NASCAR Not for Sale After All

The France family isn't looking to sell its racing sanctioning body. Instead, minority investors are being sought.

Monster Energy NASCAR Cup Series Awards
Jonathan Ferrey—Getty Images

A majority stake in NASCAR is not for sale, after all, according to a report from Forbes Wednesday. A report from Reuters in May claimed that members of the France family, who own majority control of the most popular stock-car racing sanctioning body in the U.S., had met with Goldman Sachs to explore options that included the sale of a majority stake, citing three unnamed sources. But, according to the Forbes report, minority investors are being sought.

NASCAR, founded by Bill France Sr. and later led by his son Bill France Jr., now is led by France Jr.’s son Brian France in the position of Chairman and CEO, but according to court documents related to Brian France’s separation from his now-ex-wife in 2007, he does not have an ownership stake in NASCAR. The sanctioning body’s only listed owners are Jim France, France Sr.’s son, and Lesa France Kennedy, France Jr.’s daughter.
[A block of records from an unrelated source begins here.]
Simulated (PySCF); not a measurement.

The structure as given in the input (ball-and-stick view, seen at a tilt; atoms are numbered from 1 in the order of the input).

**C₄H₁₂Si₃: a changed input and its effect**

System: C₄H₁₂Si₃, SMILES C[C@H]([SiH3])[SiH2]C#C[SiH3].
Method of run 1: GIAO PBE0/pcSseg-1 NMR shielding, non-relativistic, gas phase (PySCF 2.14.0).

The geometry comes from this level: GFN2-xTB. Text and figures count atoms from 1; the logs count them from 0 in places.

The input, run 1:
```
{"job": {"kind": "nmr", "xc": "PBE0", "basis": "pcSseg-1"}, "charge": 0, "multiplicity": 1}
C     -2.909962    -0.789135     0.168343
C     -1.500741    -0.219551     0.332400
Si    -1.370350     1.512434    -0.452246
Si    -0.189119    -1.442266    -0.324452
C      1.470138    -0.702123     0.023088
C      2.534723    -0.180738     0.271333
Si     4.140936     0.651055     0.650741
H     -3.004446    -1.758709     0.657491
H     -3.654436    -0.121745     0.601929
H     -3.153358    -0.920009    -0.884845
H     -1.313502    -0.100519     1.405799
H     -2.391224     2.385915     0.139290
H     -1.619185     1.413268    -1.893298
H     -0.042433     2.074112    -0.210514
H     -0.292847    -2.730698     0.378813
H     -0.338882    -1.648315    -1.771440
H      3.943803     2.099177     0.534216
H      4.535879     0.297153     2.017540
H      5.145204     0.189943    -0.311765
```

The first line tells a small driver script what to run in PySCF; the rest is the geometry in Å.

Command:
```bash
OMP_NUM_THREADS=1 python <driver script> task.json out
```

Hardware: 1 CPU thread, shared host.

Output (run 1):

After the Reuters report of the potential sale, The Associated Press obtained a copy of a memo from NASCAR President Brent Dewar to NASCAR employees that stated the France family "remains dedicated to the long term growth of our sport” and that NASCAR didn’t comment on "industry rumors.”

Officials with the sanctioning body are mum on the topic of a search for investors.

The France family also owns and operates International Speedway Corporation, the parent company of several NASCAR-sanctioned tracks, including Auto Club Speedway in California; Chicagoland Speedway in Illinois; Darlington Raceway in South Carolina; Daytona International Speedway and Homestead-Miami Speedway in Florida; Martinsville Speedway and Richmond Raceway in Virginia; ISM Raceway in Arizona; Talladega Superspeedway in Alabama; Watkins Glen International in New York; Kansas Speedway; and Michigan International Speedway.

NASCAR recently announced its acquisition of the ARCA Racing Series, another sanctioning body for U.S. stock-car racing.

Race attendance and TV ratings have declined in recent years, and marquee names in the sport, including those of Jeff Gordon, Tony Stewart, and Dale Earnhardt Jr., have gone the way of retirement in the last three years. Monster Energy, the title sponsor of NASCAR’s premier series, recently renewed its sponsorship deal with NASCAR for only one year, carrying it through 2019, only the third year of the relationship. Upon the announcement of Monster’s one-year renewal, NASCAR said it was re-examing its sponsorship structure, and NASCAR Chief Operating Officer Steve Phelps said a relationship with Monster beyond 2019 was “highly unlikely."